Old, failed economic ideas die slowly.

The political class tends to tinker with their failings to extend their damaging effects.

At present it seems the old world has no reliable model that ‘works’ to deliver wealth and adequate output. At the same time the Chinese model is half-formed and untested.

Since the economic future is more opaque than at any time in the last two centuries, populist political statements of certainty are plainly unsupportable.

In all this the suggestion that Britain will either do better or worse as a free-floating economic island cannot be supported. Certainly in the near future the economic management of each and every region of the world economy will be more unstable, more volatile, less predictable than in the prior periods of ‘closed-loop’ economies.

That applies with force to the economic management of smaller economic states, whatever the nuanced form of capitalism is applied.

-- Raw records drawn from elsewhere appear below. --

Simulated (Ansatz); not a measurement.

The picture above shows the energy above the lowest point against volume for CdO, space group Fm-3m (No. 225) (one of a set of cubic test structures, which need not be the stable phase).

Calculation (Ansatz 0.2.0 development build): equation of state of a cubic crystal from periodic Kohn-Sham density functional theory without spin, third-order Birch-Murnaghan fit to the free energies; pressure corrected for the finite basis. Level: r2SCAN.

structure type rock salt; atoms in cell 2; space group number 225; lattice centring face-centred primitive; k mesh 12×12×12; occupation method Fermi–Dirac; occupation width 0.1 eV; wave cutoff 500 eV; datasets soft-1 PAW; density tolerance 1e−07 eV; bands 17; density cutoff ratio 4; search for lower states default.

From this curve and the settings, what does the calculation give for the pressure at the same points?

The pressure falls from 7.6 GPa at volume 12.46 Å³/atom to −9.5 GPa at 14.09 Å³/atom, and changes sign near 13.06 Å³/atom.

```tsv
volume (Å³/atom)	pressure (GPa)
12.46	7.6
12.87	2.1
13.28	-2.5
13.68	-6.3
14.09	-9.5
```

IN addition, it can be asserted with some confidence that, as the period of globalization changes over some decades to a period of mature stable power blocks, with currencies, energy supply, resources, populations, socio-political structures, industrial outputs contained in defined borders, then small states that operate outside such structures will have to have – relatively - better educated workers, better managed economic activity, greater capitalization, be more creative, more productive, more resilient, more market responsive and more sophisticated that those great blocks they compete with in order to survive, let alone thrive.  

Who seriously believes the history of the UK since 1945 makes such a scenario a probable outcome?

The distortion of economics by social preconceptions.

The present economic prejudice required global relocation of activity according to perceptions of what should or should not be done in particular places – thus engineering in Germany, agriculture in France, financial services in the USA and the UK, and high technology, movies and software in the USA.

NO matter that this made little sense in terms of the historical competences of the populations, rather it was a mechanism for financial control via banking houses to direct the activity of the globe, and to vastly enrich themselves in the process.

The result is completely inappropriate and unnecessary wealth accruing to banking ‘taipans’, poverty and misery visited on huge population groups previously profitable employed in gainful activity in the ‘old’ economies, immense concentrations of new wealth founded in the east, huge numbers of Asians newly prosperous, and trillions in surpluses accruing to remote peoples who find themselves sitting on land full of oil and gas.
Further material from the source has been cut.